Energy gets better but inadequate deal

March 12, 2015 12:00 am | Updated 05:42 am IST - HYDERABAD:

A day before the public hearings scheduled by the Telangana State Electricity Regulatory Commission (TSERC) over the discoms’ tariff hike proposals, budgetary allocations by the State government towards power subsidy prove to be a watered down affair, indicating heavy tariff hikes imminent for consumers.

The Telangana State Budget for the year 2015-16 shows the allocation for agricultural and allied subsidies at Rs. 4,257.24 crore, which is way below the revenue gap shown by the Southern and Northern power distribution companies in their Aggregate Revenue Requirement notes submitted to the TSERC.

The discoms projected the revenue gap at Rs. 6,476 crore after tariff hikes, which is 52 per cent higher than the budgetary allocations. The deficit can be realised only through further rise in tariffs, unless government chips in with supplementary allocations, says M. Venugopala Rao from the Centre for Power Studies. Nevertheless, the provisions are higher than the Rs.3,000 crore allocations in the previous budget towards subsidy.

The total budgetary provisions for Energy sector have been put at Rs.7,400 crore, of which Rs.1,380 crore are shown under planned outlay. Of the planned budget, Rs.1,000 crore are marked for capital infusion into the Telangana State Power Generation Corporation (TSGENCO), for various projects on the cards.

TSGENCO got Rs.1,000 crore more as grant-in-aid, which is assumed to have been given for financial restructuring of the public utility.

Another Rs.455.76 crore has been allocated for the Telangana Tranmission Corporation under grants-in-aid.

In his budget speech, Minister for Finance E. Rajender proposed 4,000 off-the-grid solar power plants of one kilowatt capacity for addressing household needs, for which the state government will offer 20 per cent subsidy in addition to the central subsidy.

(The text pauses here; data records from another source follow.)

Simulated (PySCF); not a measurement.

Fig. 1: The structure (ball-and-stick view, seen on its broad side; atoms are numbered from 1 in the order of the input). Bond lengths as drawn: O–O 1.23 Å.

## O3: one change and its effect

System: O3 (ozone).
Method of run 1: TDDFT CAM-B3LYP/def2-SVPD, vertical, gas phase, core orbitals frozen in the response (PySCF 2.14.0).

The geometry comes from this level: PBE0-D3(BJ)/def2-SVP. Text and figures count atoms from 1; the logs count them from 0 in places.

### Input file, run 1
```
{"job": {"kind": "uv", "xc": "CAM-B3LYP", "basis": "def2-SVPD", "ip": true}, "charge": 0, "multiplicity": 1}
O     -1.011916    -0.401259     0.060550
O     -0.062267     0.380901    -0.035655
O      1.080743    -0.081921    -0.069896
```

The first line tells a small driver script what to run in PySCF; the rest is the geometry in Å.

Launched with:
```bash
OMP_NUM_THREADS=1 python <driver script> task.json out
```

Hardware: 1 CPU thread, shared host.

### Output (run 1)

However, the plan allocations for the Telangana New and Renewable Energy Development Corporation (TNREDC) have been put at a little over Rs.180 crore, which is Rs.60 crore less than previous year’s budgetary provisions.

“Overall allocation for Energy is substantially higher. But the subsidy provisions will not suffice the implicit subsidy requirements projected by the discoms,” Mr.Rao says.